Follow the instructions under Get the latest data. If you use the virtual environment from above, you will already have the awscli installed.

As of 3/23/2017, this will download approximately 2.7Gb, so make sure you have both bandwidth and space (i.e. don’t do this at a hacknight).

1) Confirm what datasets are ready, which need work, and mark them accordingly to help the data team

At this time, we have identified a series of datasets, the priority of Housing Insights shareholders for respective datasets, and how far along contributors are in preparing one.

Save yourself duplicate effort and maximize your effectiveness by reviewing the Requsted Data Status spreadsheet on Google Docs.

Familiarizing yourself now will help, because you will need to update this spreadsheet later.

2) Download the raw data file for your new data source

Store the raw data file on your local hard drive.

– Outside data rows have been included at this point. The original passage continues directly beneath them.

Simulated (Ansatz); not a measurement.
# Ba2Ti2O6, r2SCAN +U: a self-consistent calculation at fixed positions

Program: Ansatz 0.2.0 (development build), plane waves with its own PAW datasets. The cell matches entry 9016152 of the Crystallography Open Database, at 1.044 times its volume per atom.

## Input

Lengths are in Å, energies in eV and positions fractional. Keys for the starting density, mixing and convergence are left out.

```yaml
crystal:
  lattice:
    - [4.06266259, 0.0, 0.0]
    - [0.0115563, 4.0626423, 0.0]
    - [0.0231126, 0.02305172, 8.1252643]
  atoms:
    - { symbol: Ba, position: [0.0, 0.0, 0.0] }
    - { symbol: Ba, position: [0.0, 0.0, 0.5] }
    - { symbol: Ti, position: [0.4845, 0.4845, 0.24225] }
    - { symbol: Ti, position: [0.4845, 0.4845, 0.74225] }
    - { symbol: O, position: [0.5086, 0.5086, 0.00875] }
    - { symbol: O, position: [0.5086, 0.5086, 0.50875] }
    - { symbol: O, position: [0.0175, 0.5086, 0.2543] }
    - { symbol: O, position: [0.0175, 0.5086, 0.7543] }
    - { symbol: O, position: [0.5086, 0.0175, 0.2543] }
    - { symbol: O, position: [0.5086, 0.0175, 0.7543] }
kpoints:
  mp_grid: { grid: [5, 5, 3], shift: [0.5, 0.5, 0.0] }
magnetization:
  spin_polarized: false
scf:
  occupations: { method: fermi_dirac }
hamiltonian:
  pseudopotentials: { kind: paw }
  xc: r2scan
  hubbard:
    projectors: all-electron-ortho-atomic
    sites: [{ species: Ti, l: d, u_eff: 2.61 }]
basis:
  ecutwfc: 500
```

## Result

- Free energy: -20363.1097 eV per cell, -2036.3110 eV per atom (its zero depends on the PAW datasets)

  • For historical data that is broken into sections by when it was collected (like census data), you can make a folder corresponding to the data’s timeframe: housing-insights/data/raw/acs/B25057_lower_rent_by_tract/2014_5year/ACS_14_5YR_B25057_with_ann.csv housing-insights/data/raw/acs/B25057_lower_rent_by_tract/2015_5year/ACS_15_5YR_B25057_with_ann.csv

  • If the data version is tied to when it was collected, be sure to put it into a data-stamped folder. For example, we can take a snapshot of the Preservation Catalog at any point in time and it could include small changes to the previous snapshot, so we store it like this:

    housing-insights/data/raw/preservation_catalog/20170315/Project.csv housing-insights/data/raw/preservation_catalog/20160401/Project.csv

3) Add a new table to table_info.json (renaming in progress - previously meta.json)

If this is a new data source that can’t go into an existing table in SQL, you’ll need to add a new table so our code knows where to put it.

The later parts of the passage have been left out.